Page Coverage & Page Yield
The Concept of Page Coverage
My cartridge prints 600 pages at 5% page coverage – What does that mean?
You’ve most likely been disappointed by the fact that your cartridge hasn’t run as long as the manufacturer claimed it should.
Almost all the ink and toner cartridges mention 5% page coverage, yet buyers don’t have a slightest of idea what it means. In todays post will be discussing how to calculate page coverage, page yield, and the reason why cartridges and ink toners do not print the number of pages it says that it should!
What is 5% Page Coverage?
International organization for standardization (ISO) introduced a standard measuring concept of page coverage that helped consumers understand the exact page yield for a toner or cartridge. Using this standard, we are able to differentiate the product with respect to the cost per print. The main intent behind standardization was to provide grounds basis which the judgement could be made. 5% page coverage implies the area of an A4 size paper that would be totally filled with ink. A black and white document with a 5% page coverage implies that 5% of the page is filled with ink and the remaining 95% is white.

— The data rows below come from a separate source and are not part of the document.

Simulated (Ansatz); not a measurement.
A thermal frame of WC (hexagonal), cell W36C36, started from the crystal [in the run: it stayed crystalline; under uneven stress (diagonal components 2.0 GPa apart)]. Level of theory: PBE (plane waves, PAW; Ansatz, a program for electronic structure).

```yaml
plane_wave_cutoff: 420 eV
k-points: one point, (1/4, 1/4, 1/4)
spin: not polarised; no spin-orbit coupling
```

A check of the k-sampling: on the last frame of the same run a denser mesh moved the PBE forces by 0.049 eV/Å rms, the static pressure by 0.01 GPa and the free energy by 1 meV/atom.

Of course this is not an accurate basis for judging the number of pages a refill can print, it also depends upon the type of printer being used, font and the content to be printed. Yet it provides a standard comparison before purchasing a product.
5% Page Coverage Examples
Almost all the manufacturers mention 5% coverage on the back while marketing their products. This means only 5% of the whole page is covered with ink without any graphics, pictures and highlighted fonts. Without this parameter it would become quite difficult to analyse the count of pages any cartridge could yield.
Let us look at an actual A4 page with 5% page coverage for better understanding.
As shown above, only 5% of the entire A4 sized page is utilized by the content, the rest of the page is blank. The page yield is generally calculated basis this parameter. For example, an HP cartridge with 5% page coverage can yield a maximum of 1800 pages.
Likewise, the same cartridge will yield 900 pages with 10% page coverage. With page coverage of 10%, you’re utilizing twice as much ink per page, so your page yield will be sliced down by 50%. However if your coverage is 2.5% than the normal 5%, your page yield will be double.
Page Coverage Calculator
If you are reading this post, chances are you are looking buy cartridge or ink for your printer. But before purchasing your next cartridge, you might want to make sure which one will print the highest count of pages.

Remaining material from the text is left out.